The View From is a part of The Asia Pivot, Artnet Pro’s biweekly members-only newsletter providing mission-critical analysis, insights, and exclusive intelligence on developments in Asia’s art markets, with a focus on business opportunities and challenges. Subscribe here to receive it directly to your inbox.
This year, we celebrate the 10th anniversary of Phillips in Asia. When I look back to a decade ago, setting up our first office in Hong Kong, it still feels surreal. We were just a small, tight-knit team, a handful of us working out of a modest space with a lot of ambition. Now, a decade on, we’ve grown into a major presence in the region. We have dedicated specialists, a robust client network across the region, and a calendar full of high-profile sales at our headquarters—30,000 square feet of exhibition space as well as our own cafe, auction room, plus offices—in the West Kowloon Cultural District.
Watching this transformation unfold from the inside has been one of the most fulfilling experiences of my career.
When I reflect on my own journey through the art trade, it’s tempting to describe it as time travel. In a way, my career has mirrored the evolution of the Asian art market itself.

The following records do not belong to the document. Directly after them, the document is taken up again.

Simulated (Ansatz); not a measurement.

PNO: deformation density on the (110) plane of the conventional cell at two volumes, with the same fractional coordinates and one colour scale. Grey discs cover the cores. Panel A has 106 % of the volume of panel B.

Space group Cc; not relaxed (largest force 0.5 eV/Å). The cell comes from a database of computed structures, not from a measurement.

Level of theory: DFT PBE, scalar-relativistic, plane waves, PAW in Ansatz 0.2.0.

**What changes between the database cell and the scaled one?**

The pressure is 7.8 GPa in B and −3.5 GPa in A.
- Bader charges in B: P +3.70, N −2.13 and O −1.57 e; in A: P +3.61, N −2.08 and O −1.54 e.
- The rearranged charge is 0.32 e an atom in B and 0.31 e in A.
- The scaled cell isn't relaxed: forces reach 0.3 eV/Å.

Jonathan Crockett in action. Courtesy of Phillips.
When I studied Chinese in Beijing during my gap year in 1997, I recognized the potential of China’s economy and its growth in the next decades. I also studied art history at university. So, when an opportunity at Christie’s London came up, I applied for the job, and that was how I started there in 2003. A year later, I moved to Sotheby’s Chinese art department in London. I traveled to Hong Kong often to help to catalog the sales of Chinese art there.
An opportunity to join the contemporary Chinese art department in Hong Kong presented itself in 2007—a time when this segment was booming. It was moving at a rapid pace, with prices and interest from collectors from around the world escalating. The department also quickly expanded to include contemporary art from Korea, Japan, and Southeast Asia. During my five years of running my own art advisory business after I left Sotheby’s in 2009, I also started selling postwar and Modern art.
I joined Phillips 10 years ago to help to launch its Asian operations. Sotheby’s and Christie’s had been in Asia for decades, but few here knew who Phillips was. We had no clients in Asia except those brought to the table by a handful of specialists and me. People confused us with the Dutch electronics company with a similar name. I even received an email asking us how to fix a broken TV! Around 80 percent of the clients participating in our initial sales in Hong Kong came from outside of Asia.
Soon we overcame the brand-recognition issue as we continued to cultivate our relationships and engage with a wider community in the region. Now, more than 80 percent of our current collectors come from Asia.

Phillips Asia headquarters in the West Kowloon Cultural District of Hong Kong. Courtesy of Phillips.
Having said that, the demographic of Asian collectors also changed dramatically over the last 10 years. We had the most seasoned collectors buying and selling with us at the beginning. We then began to see many young collectors buying from us—our brand as an auction house seems to resonate with a younger audience. Among the youngest are in their 20s, though the core group of young collectors are in their 30s and 40s. These young collectors have brought to us their parents, many of whom are collectors but who had not heard of us before.
The buying habits of these young collectors who are just beginning their art-collecting journey pose a stark contrast to their counterparts in the West. They are confident, participating at the highest level of our evening sales and comfortably spending millions of dollars with their first transactions, sometimes more than $10 million. We did not know who they were initially, and only found out later that a lot of them were either from second-generation wealth or entrepreneurs who have built successful businesses. They have been schooled abroad or are in tune with contemporary popular culture. The rising market—something that changed only recently—appealed to them.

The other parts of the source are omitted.